Some Hershey's Employees Want to Unionize, Say Workplace Not So Sweet

As many as 1,100 employees of a Hershey's Chocolate plant in Stuarts Draft, Virginia, are considering unionizing after complaining of a relentless work schedule in a demoralizing "prison"-like environment.

"It's known as the Hershey prison and we get home release," Hershey's employee James Gibson said in a video released by More Perfect Union on Thursday. "I've worked 33 days straight...people are going on their breaks and just not coming back and not wanting to be a part of it and leaving."

Former Hershey's employee Janice Taylor recalled working 72 days without a break and allegedly being denied time off if she could not cover her shifts while she was at the plant.

"I was exhausted both physically and mentally," said Taylor in the video. "Did I try to get days off? Yes. I was denied that weekend unless I got my own coverage. We were considered essential employees, So yes, the overtime was there. Yes, the overtime was forced."

Taylor said that she had "no doubt" that she was fired for supporting the unionization effort and claimed that management had been monitoring her pro-union activities online before she was let go allegedly for returning from a break 14 minutes late.

"They obviously had people or agents watching our Facebook posts or our social media," Taylor added.

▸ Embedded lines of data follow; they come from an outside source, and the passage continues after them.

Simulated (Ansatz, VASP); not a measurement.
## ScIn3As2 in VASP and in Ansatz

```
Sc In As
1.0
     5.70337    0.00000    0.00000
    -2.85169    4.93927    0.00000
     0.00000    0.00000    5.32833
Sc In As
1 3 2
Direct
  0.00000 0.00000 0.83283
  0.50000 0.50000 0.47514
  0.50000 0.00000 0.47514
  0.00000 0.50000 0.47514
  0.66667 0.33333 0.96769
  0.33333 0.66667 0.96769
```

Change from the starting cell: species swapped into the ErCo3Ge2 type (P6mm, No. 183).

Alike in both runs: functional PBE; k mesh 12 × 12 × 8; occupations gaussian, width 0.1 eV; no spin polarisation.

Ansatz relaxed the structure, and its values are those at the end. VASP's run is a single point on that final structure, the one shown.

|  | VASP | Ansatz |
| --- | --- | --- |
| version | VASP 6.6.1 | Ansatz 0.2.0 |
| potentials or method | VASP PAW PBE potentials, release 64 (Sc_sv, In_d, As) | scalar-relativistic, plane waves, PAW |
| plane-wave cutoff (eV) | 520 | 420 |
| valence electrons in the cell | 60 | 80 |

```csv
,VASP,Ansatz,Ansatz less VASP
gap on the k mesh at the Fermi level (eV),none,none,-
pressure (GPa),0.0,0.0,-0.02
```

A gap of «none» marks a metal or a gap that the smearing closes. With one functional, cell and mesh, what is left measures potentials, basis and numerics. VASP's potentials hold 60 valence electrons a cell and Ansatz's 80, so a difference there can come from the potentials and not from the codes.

Hershey's Chocolate Labor Union Virginia Workers Unionization
Workers at a Hershey's Chocolate factory in Stuarts Draft, Virginia are seeking to unionize with the Bakery, Confectionery, Tobacco Workers and Grain Millers' International Union. "King Size" Hershey's chocolate bars are pictured in this photo taken in Chicago, Illinois, on July 16, 2014. Scott Olson/Getty

Some of the workers also complained of nepotism and what they said was an inequitable two-tiered pay structure, with "tier one" employees receiving significantly more pay and vacation time than others.

"There's not really much room for advancement if you're not in one of the cliques [or] if you're not a family member of someone that's in power," said former employee Eve Crutchfield.

Director of Organization John Price of The Bakery, Confectionery, Tobacco Workers and Grain Millers' International Union (BCTGM) said in the video that unfair labor practice charges would be filed against Hershey's and that the union was "not going to turn our heads on spying on union activities."

A website allegedly put up by Hershey's warned plant employees that unionizing would subject them to union leaders taking "gambles with employees' wages and benefits" and that the plant "always puts its employees first."

The site claims that a union is "a business with goals, objectives, philosophies, and rules that don't always align with those of the company and our employees."

It denounced BCTGM (the same union that represented Kellogg's workers on strike last year) for causing "over 1 million workdays lost over 10 years due to strikes." It also accused the organization of "criminal activity."

Workers at the Hershey's Stuarts Draft facility had a change in management amid the push for unionization, with a new plant manager taking over earlier this month. Price told The News Leader that the change may have been part of an anti-unionization tactic that attempts to calm displeased workers.

"Hershey is committed to being an employer of choice for our teams in Stuarts Draft and around the world," Jeff Beckman, director of corporate communications for The Hershey Company, said in a statement to Newsweek.

"While we respect our team members' right to make an educated decision on whether they want to be represented by a third-party like a union, we believe the insertion of a union would be counter-productive and undermine the open and collaborative environment that has allowed the Stuarts Draft plant to thrive for nearly 40 years," added Beckman.

Workers at the plant are expected to begin voting on unionizing next week, with ballots to be counted on March 24.

Newsweek reached out to BCTGM for comment.

Update 02/18/22, 4:10 p.m. ET:This article has been updated to include a statement from Jeff Beckman, director of corporate communications for The Hershey Company.